Regex optimisation fun time exercise for kids! Taking gnarf's regex as a starting point:
^(.)\1*(.)?(?:\1*\2*)*(.)?(?:\1*\2*\3*)*$
I noticed that there were nested and sequential *s here, which can cause a lot of backtracking. For example in 'abcaaax' it will try to match that last string of ‘a’s as a single \1* of length 3, a \1* of length two followed by a single \1, a \1 followed by a 2-length \1*, or three single-match \1s. That problem gets much worse when you have longer strings, especially when due to the regex there is nothing stopping \1 from being the same character as \2.
^(.)\1*(.)?(?:\1|\2)*(.)?(?:\1|\2|\3)*$
This was over twice as fast as the original, testing on Python's PCRE matcher. (It's quicker than setting it up in PHP, sorry.)
This still has a problem in that (.)?
can match nothing, and then carry on with the rest of the match. \1|\2
will still match \1 even if there is no \2 to match, resulting in potential backtracking trying to introduce the \1|\2
and \1|\2|\3
clauses earlier when they can't result in a match. This can be solved by moving the ?
optionalness around the whole of the trailing clauses:
^(.)\1*(?:(.)(?:\1|\2)*(?:(.)(?:\1|\2|\3)*)?)?$
This was twice as fast again.
There is still a potential problem in that any of \1, \2 and \3 can be the same character, potentially causing more backtracking when the expression does not match. This would stop it by using a negative lookahead to not match a previous character:
^(.)\1*(?:(?!\1)(.)(?:\1|\2)*(?:(?!\1|\2)(.)(?:\1|\2|\3)*)?)?$
However in Python with my random test data I did not notice a significant speedup from this. Your mileage may vary in PHP dependent on test data, but it might be good enough already. Possessive-matching (*+) might have helped if this were available here.

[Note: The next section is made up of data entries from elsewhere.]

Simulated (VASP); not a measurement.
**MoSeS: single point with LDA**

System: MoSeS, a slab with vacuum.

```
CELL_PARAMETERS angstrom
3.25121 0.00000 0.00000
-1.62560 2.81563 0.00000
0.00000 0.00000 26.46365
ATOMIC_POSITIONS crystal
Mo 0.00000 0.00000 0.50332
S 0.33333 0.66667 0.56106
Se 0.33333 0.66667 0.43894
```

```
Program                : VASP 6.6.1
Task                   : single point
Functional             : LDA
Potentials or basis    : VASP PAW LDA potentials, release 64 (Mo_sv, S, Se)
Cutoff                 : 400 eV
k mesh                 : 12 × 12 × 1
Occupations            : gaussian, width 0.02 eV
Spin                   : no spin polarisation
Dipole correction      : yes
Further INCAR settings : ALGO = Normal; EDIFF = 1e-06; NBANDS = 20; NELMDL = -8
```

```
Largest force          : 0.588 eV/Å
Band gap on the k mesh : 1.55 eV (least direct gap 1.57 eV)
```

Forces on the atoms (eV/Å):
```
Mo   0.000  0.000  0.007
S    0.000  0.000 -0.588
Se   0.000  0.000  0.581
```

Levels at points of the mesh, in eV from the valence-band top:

No regex performed better than the easier-to-read Python alternative:
len(set(s))<=3
The analogous method in PHP would probably be with count_chars:
strlen(count_chars($s, 3))<=3
I haven't tested the speed but I would very much expect this to be faster than regex, in addition to being much, much nicer to read.
So basically I just totally wasted my time fiddling with regexes. Don't waste your time, look for simple string methods first before resorting to regex!